A former official recalls of him, “He wasn’t terrible. He didn’t have an unnuanced view. He wasn’t completely monochrome. He wasn’t all black.” A political colleague of the period says he was a “competent” health minister but “much more suited to border protection than health”.


Read more: Dutton, set to become Liberal leader, wants people to see 'the rest of my character'


Late in 2014 he was moved to immigration, where he was known for harsh decisions and uncompromising statements. And a 2015 joke, caught on an open mic, about climate change and the Pacific. “Time doesn’t mean anything when you’re about to have water lapping at your door,” he quipped to then PM Tony Abbott and fellow minister Morrison. It dogs him still.

The ambitious Dutton lobbied for the creation of a super national security portfolio and PM Turnbull eventually accommodated him. In his new home affairs job Dutton continued to give no quarter.

But he wanted more, and quickly. He trailed his coat for a challenge to Turnbull, which came to a head in August 2018. But he was outdone in the manoeuvring and lost to Morrison.

In 2021, issues surrounding two ministers, Christian Porter and Linda Reynolds led to a reshuffle that put Dutton into defence. He was like a pig in the proverbial – a highly activist minister in a portfolio he relished.

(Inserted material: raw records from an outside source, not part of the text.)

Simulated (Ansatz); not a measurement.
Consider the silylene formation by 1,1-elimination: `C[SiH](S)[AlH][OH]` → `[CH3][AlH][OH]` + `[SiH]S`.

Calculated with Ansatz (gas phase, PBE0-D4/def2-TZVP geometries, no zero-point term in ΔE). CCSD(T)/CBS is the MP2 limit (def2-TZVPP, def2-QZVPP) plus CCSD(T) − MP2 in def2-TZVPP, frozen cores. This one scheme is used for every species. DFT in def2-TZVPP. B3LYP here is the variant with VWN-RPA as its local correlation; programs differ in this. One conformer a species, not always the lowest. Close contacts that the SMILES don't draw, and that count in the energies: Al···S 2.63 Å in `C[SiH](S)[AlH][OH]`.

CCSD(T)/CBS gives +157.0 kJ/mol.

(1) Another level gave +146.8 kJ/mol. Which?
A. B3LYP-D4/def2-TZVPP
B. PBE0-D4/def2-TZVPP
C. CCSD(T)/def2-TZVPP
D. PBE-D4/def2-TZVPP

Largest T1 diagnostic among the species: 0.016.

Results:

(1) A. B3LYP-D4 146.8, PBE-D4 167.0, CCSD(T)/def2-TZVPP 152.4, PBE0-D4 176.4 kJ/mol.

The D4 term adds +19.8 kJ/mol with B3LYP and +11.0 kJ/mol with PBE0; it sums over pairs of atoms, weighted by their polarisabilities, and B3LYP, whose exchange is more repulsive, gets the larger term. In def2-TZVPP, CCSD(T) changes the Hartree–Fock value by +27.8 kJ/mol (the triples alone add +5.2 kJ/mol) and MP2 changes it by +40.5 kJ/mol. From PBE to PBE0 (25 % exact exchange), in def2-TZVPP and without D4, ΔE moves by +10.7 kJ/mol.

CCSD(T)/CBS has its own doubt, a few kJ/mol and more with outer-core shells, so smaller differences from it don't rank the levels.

He countermanded the chief of the Australian Defence Force Angus Campbell in relation to some recommendations from the Brereton inquiry into alleged Australian war crimes in Afghanistan. The AUKUS agreement put him at the centre of the early plans for the nuclear-powered submarines, and he had ambitions for a wide overhaul of defence capability.

The portfolio also gave Dutton a platform to talk up the threat from China.

Dutton reached out to experts, including to Peter Jennings, then head of the government-supported defence think tank, the Australian Strategic Policy Institute.

“He was different from how people talk about him,” Jennings says. “He was happy to listen, very engaged, self-deprecating, clearly in control of his ego.”

Neil James, of the Australia Defence Association, says as defence minister Dutton was “generally respected by the military and by the defence community more generally, particularly compared to some of his predecessors over the last decade”.

A source who has worked with him in the national security area describes him as pragmatic, “a mainstream right winger, but not a Trumpian version. He thought the radicalism of the Republican party was lunacy.”

His pragmatism came out on marriage equality. Although he opposed same-sex marriage, he saw its legalisation as inevitable and pushed (with then finance minister Mathias Cormann) for a postal vote. When that passed he voted for the 2017 legislation.

In last week’s statement announcing he would stand for leader, Dutton sent up a centrist flag within the party. “We aren’t the Moderate Party. We aren’t the Conservative Party. […] We are the Liberal Party,” he said.

“We believe in families - whatever their composition. Small and micro businesses. For aspirational hard working ‘forgotten people’ across the cities, suburbs, regions and in the bush.”


Read more: Grattan on Friday: Stellar first week for Anthony Albanese but tough months ahead


This, of course, is motherhood. In the months ahead there will be many questions. One of the big ones will be: to what extent should the Liberals give up on the “teal” urban seats, the seats of the Menzian party, lost at this election? Those within the party dismissive of these seats see its future in the outer suburbs and the regions.

The post election Liberal Party might be likened to a ship with gaping holes forward (the progressive wing which has leaked to the teals) and aft (the conservative base, which has eroded to small parties on the right and non-teal independents).

Some Liberals argue Dutton will be well placed to repair the latter. “We can’t chase the teal [seats] till we do something about the base,” says one.

Bragg hopes the Dutton era might be like “Nixon and China” but, more realistically, says “the concern is how it is going to work in Melbourne and Sydney”.

Whatever efforts he makes to broaden his own image, or project a different one, it is difficult to see Dutton as the person to win back teal areas (and that’s apart from independents being inherently hard to dislodge).

Dutton will begin his new job sounding upbeat. But history tells us, and him, the first leader of the opposition after a party loses office is unlikely to be the one who takes it back into power.